ADVERTISEMENT

Feel the Burn

Review: Michael Bay’s ‘Pain & Gain’ is surprisingly entertaining

AP
April 26, 2013

Michael Bay—the man behind the Transformer films, Armageddon, The Rock, and other bombastic fare—is a divisive figure. Some critics say he’s a nightmarish whirling dervish, trading coherence for explosions and quick cuts and jittery handheld close-ups. Other critics say he’s an auteur in the truest sense of the word, a director working within the studio system with a consistent style and worldview and a surprising sense of humor.

Both camps are correct. But, after the small budget, big-muscled, darkly comic buddy caper Pain & Gain, the second group may have the upper hand.

Body builder and convicted fraudster Daniel Lugo (Mark Wahlberg) believes in the American Dream. "We all start equal," he says early on, adding, "If you’re willing to do the work, you can have anything." He’s a font of one-liners extolling the greatness of America. Here he is on wasting one’s potential: "It’s worse than sickening. It’s unpatriotic."

Lugo is tired of wearing sweatpants to work, tired of getting turned down by women, and tired of seeing no social payoff for the hours, days, and weeks he spends in the gym getting shredded. So he takes matters into his own hands. Along with Adrian (Anthony Mackie) and Paul (Dwayne "The Rock" Johnson), Daniel decides to kidnap multimillionaire scuzzball weakling Victor (Tony Shalhoub) and force him to sign over his life savings, home, and boat.

Film Review-Pain and Gain
AP

The irony of invoking The American Dream while stealing from a self-made man is not lost on Bay. "Killing me is not going to give you job skills," Victor says after signing away his property. Sure enough, the muscle-bound kidnappers run out of money and need to steal again.

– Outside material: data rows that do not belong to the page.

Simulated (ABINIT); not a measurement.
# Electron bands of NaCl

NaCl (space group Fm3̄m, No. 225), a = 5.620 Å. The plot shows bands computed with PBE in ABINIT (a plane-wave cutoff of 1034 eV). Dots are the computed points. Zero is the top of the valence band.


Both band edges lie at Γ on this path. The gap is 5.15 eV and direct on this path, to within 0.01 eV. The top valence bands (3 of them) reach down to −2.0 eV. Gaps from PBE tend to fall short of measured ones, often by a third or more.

Indeed, there are so many discussions of America in the movie and so many claims made on America by the beefed-up thieves, that one wonders if Bay is attempting a sly commentary on American life in the post-Cold War, pre-9/11 era in which the film is set. A muscular hyper-power with strength to spare but no focus, he seems to be saying, is a bad combination. I can’t help feeling that more than one film school dissertation will be written about how a well-known fan of the American military such as Michael Bay repeatedly invokes the American Dream in Pain & Gain.

Bay’s ecstatic style—the swooping camera shots and epic, 360-degree spins—are used to perfectly ironic effect in this film about bumbling boneheads whose self-perception is divorced from reality. Bay also seems to have toned down his editing method, at least for this movie. Pain & Gain is more intelligible than any of the Transformer films, and less slap-dash than the hastily cut Armageddon.

It’s also deeply, darkly humorous. Wahlberg is at his best, playing a know-nothing who thinks he’s a know-something with a wide-eyed naiveté when things go wrong. Johnson reminds us that he’s the most under-utilized asset in the film business, portraying an almost-reformed drug addict who is good at hurting people but hates to do so.

Bay makes excellent use of Miami’s natural (and surgically enhanced) talents: beaches, gyms, waterfront mansions, and strip clubs are in abundance. Not for the kiddies, this immensely entertaining flick is a hard-R romp through seedy South Florida.